Someone posted this link, so I am just repeating it: https://www.youtube.com/watch?v=rdCmB8Tnvmw. This is an hour long video focusing on different kinds of breathing as part of yoga. Do look at the top comment (as of now) as it provides time-links to 12 different kinds of breathing - bhastrika, kapal bhati, bahya pranayama, agnisaar kriya, anuloma viloma, bhramari, udgeeth, ujjai, shitali, sikkari.

If someone develops 3 of the practices on their own, sure, they can describe only what they know. But if they sourced (and productized) 3 of them from a known source, they should refer to the main source, no? Kinda like open source - use but credit.



If I learn 3 exercises lifted from a course of 20 and start doing them, say dead lifts, pull ups and bent over rows, then because the Youtube channel I learnt them off doesn't mention the other course I'm not going to find out about it?
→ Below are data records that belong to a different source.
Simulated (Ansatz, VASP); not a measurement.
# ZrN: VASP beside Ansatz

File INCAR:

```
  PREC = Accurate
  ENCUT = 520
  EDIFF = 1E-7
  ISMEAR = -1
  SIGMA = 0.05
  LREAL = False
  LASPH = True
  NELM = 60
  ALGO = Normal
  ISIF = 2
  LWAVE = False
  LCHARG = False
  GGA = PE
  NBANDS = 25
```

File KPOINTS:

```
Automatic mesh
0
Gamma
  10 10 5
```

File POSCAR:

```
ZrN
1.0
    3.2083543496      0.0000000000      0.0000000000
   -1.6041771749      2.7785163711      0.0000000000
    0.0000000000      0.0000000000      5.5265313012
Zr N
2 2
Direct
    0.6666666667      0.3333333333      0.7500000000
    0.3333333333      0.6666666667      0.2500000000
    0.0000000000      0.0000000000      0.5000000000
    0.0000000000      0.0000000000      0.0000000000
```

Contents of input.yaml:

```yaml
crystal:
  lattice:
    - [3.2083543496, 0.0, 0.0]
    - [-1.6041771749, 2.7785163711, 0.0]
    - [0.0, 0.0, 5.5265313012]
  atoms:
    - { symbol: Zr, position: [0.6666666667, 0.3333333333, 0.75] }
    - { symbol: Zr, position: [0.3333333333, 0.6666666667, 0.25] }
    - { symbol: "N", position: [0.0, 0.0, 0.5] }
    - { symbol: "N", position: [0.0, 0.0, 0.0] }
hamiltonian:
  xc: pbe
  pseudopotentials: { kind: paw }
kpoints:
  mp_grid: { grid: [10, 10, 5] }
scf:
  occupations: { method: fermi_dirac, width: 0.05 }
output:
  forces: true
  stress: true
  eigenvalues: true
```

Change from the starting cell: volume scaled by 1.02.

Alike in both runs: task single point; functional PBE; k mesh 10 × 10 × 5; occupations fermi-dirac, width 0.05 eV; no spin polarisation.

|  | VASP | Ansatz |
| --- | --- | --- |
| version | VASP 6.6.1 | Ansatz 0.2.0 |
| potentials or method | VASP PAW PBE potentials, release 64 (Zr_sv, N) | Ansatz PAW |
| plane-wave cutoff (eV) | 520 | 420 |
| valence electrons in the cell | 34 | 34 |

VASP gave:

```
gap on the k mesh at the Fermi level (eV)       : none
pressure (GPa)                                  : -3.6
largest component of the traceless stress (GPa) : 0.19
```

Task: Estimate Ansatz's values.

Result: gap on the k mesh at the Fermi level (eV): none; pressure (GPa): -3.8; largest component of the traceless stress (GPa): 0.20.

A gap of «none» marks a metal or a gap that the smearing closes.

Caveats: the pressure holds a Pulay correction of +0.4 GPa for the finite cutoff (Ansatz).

Even if we were to wind that back to an earlier time period without all the benefits that search algorithms and the like bring, how would one who benefits from these techniques have such low interest that they'd never bother to find out anything more? I don't buy it.

> Kinda like open source - use but credit.

I'm all for giving credit. What I don't see is how that negatively impacts anyone in this situation - is Patanjali looking for credit? Does he need credit? Have they brought any of his techniques to more people?

All of these questions are yet to be answered with anything approaching a negative impact.